Jackson Pollock said of his wife Lee Krasner, "I'd be dead by now if it weren't for her“. Krasner, certainly one of the most important and innovative artists of her time, sacrificed her own genius to guide her husband Jackson Pollock through his life of excessive drinking and make him a star. He went on to lead a dazzling career thanks to Krasner and Clement Greenberg. Pollock's wife Lee Krasner herself remained in the background as an artist. Her virtuoso all-over works were only truly discovered and appraised after her death.

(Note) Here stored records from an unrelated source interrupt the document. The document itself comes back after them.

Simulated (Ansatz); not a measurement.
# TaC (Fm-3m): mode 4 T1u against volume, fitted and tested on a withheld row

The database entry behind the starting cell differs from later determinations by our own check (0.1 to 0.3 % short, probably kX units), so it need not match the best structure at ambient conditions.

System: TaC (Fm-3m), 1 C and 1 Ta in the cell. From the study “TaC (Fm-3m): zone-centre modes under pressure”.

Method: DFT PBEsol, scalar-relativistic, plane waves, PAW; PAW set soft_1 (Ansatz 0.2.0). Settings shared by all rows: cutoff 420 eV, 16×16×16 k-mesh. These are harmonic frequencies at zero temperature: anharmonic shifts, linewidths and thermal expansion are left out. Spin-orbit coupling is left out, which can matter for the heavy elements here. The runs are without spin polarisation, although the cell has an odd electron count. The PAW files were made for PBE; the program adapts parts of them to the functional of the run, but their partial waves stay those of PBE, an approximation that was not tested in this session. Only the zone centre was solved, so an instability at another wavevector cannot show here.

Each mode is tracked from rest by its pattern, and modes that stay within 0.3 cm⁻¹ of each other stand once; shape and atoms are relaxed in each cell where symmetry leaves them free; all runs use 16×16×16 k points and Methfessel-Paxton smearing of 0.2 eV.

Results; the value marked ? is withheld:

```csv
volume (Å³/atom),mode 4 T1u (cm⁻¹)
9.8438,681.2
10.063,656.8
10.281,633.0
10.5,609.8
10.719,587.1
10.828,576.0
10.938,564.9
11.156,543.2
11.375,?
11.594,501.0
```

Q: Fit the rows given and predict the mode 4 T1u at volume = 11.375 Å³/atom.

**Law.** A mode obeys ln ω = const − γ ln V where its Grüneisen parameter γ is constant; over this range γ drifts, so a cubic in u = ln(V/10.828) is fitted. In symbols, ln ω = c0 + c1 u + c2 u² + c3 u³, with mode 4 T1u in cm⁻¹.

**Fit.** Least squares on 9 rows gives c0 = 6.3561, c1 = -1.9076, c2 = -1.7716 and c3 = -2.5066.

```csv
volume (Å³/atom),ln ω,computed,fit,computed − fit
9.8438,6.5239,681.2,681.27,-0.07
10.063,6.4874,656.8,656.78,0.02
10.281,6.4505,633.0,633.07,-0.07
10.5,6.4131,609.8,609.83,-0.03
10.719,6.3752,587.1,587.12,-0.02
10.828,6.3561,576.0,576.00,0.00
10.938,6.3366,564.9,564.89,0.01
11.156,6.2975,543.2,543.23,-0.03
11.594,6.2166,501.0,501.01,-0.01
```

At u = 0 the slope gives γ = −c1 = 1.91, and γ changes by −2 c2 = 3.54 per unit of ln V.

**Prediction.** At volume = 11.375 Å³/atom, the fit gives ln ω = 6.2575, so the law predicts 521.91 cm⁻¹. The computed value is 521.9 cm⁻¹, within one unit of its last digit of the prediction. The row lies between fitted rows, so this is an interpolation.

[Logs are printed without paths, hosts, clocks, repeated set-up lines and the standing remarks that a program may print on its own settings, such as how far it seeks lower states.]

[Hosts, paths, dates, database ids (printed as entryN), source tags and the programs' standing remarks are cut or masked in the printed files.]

The exhibition A Gesture of Conviction - Women of Abstract Expressionism - Works from the 1950s and 60s is dedicated to the art of Krasner along with 9 other American and 3 European painters. Their expressive works clear up the cliché of gestural painting as primarily "masculine" artistic expression. The group exhibition refers to the aesthetic changes and innovations of the New York School and abstraction in Europe based on the art of these brilliant companions of painters such as Jackson Pollock, Willem de Kooning, Hans Hartung et al.
Long disadvantaged by both the art market and art history, stylized into "muses" and marginalized, many female artists fought for recognition, especially in the 1950s and 1960s. In New York, they took part in discussions in the renowned group "The Club" - but they were refused membership for a long time. They were represented in groundbreaking exhibitions - including the Stable Gallery and Betty Parsons - but had overall fewer exhibition participations compared to their male colleagues. Their works were much harder to sell and went for far lower prices. For this reason, some of them, such as Lee Krasner, Grace (George) Hartigan, or Michael (Corinne) West, adopted male or at least gender-neutral artist names. With the 2016 exhibition Women of Abstract Expressionism, the Denver Art Museum laid the institutional spotlight on the remarkable protagonists of the 1940s and 1950s for the first time.
In an actual “gesture of conviction” the presentation at SETAREH joins the efforts and achievements - especially more recent ones - to relight the canon of art history and the art market. It is the first gallery exhibition of its kind in Europe. In addition to the gestural works of the now recognized artists Lee Krasner and Helen Frankenthaler, works from their New York colleagues Mary Abbott, Amaranth Ehrenhalt, Perle Fine, Judith Godwin, Grace Hartigan, Charlotte Park, Yvonne Thomas and Michael Corinne West will also be presented. Their vibrant paintings are complemented by the cool abstractions of the Norwegian artist Anna-Eva Bergman, who belongs to the Nouvelle École de Paris, and by the powerful action paintings of Judit Reigl, who was born in Budapest and works in Paris. These are flanked by the delicate watercolors of the somewhat younger Viennese painter Martha Jungwirth.
The power, skill and virtuosity of the painters of the 1950s and 60s can be clearly felt in the exhibition. Together, the works bear witness to these artists’ creative urge and passion to find an affective and spontaneous means for the artistic expression of their time.